Pakistan started its jihad against India in Kashmir in November 1989 and its first suicide attack against civilians took place in Srinagar on 25 December 2000 – long before the west's invasion of Afghanistan.
The Taliban, too, appeared in the region in the middle of 1990, but the political mainsprings behind them, namely Pakistan's ambition to change the balance of power equation on its eastern and western border via state-sponsored terrorism, were long present in the Pakistani body politic. The Afghan war merely provided cash and international support that Pakistan needed to give practical shape to its regional ambition.
The Talibanisation of Pakistan and the threat to its internal stability stem from Islamabad's insistence on employing terrorism as a state policy towards its neighbours, a case of the tail wagging the dog. Mr Khan's attempt to blame the west, under these circumstances, is tantamount to placing the cart before the horse.
Randhir Singh Bains
Gants Hill, Essex
As Imran Khan says in his despairing commentary, the murderous polarisation of religious and political life in Pakistan would not have arisen without our "war on terrorism". This goes both for the murder of a liberal politician and the calls by Muslim villagers for the hanging of a Christian woman accused of blasphemy.
The polarisation that Khan laments is not confined to Pakistan but sweeps across much of the Muslim world as one response to serial military adventures by western powers, from crusades through colonial wars and the establishment of Israel to current interventions in Iraq, Afghanistan and "tribal areas" of Pakistan.

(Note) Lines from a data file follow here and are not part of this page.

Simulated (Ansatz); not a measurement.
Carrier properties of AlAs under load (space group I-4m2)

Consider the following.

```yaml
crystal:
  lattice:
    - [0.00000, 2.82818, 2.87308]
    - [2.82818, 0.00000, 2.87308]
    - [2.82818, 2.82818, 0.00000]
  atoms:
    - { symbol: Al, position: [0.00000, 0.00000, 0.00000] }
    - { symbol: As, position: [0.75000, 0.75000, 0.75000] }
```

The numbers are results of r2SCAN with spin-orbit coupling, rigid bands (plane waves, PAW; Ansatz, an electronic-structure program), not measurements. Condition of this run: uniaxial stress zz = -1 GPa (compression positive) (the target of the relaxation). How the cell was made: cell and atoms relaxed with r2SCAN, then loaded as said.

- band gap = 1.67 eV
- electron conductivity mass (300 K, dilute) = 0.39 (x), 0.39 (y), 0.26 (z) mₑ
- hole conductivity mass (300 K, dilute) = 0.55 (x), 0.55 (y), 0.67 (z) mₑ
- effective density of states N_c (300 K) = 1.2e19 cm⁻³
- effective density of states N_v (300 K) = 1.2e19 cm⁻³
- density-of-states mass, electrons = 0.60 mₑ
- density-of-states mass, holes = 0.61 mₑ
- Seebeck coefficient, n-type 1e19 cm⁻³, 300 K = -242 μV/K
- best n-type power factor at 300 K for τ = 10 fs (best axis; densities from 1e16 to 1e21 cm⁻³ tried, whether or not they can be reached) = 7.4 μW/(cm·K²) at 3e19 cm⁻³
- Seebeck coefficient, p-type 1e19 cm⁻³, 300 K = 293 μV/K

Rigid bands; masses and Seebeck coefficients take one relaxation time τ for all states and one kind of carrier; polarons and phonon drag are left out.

Oddly, another report in the same Observer features another Muslim village, Bil'in in West Bank Palestine ("Mother tells of fresh tragedy", World). Here, as a Muslim mother mourns the death of her daughter in a protest at the Israeli "separation fence" the polarisation follows different lines.
The Muslim villagers who defy lethal gas shells and liquid filth are joined by Jews and Christians. People of several religions or none are united by a commitment to human rights and international law. In this naive view, a wall that cuts a village from its land is unacceptable, as is the use of armed force against unarmed protesters.
At her daughter's funeral, the bereaved mother said she did not seek revenge. That was a matter for God, but she called on "the people of Israel to take a firm stand against the occupation... because only together will we be able to put an end to the tragedy of our two peoples".
So much unnecessary suffering is caused by "religion". If miracles could happen (sadly not, as we know) nothing would be more wonderful than that one of the fanatical mullah thugs could come back from the dead and state to the world: "Sorry mates, we were all so terribly wrong for such a long time. There is no god. Nothing! Please pass me Dawkins's book."
Also one can't escape noticing that most of the Islamic states are failed (Pakistan, Somalia, Yemen, Afghanistan, Bangladesh etc), have a very low literacy rate and are economically unsuccessful. Well, the promise is then in the other life!
Religious fundamentalists are not how they are because they are convinced that they are right, but because they are terrified they are wrong. Attempts to enshrine blasphemy in laws world-wide do nothing to change this view.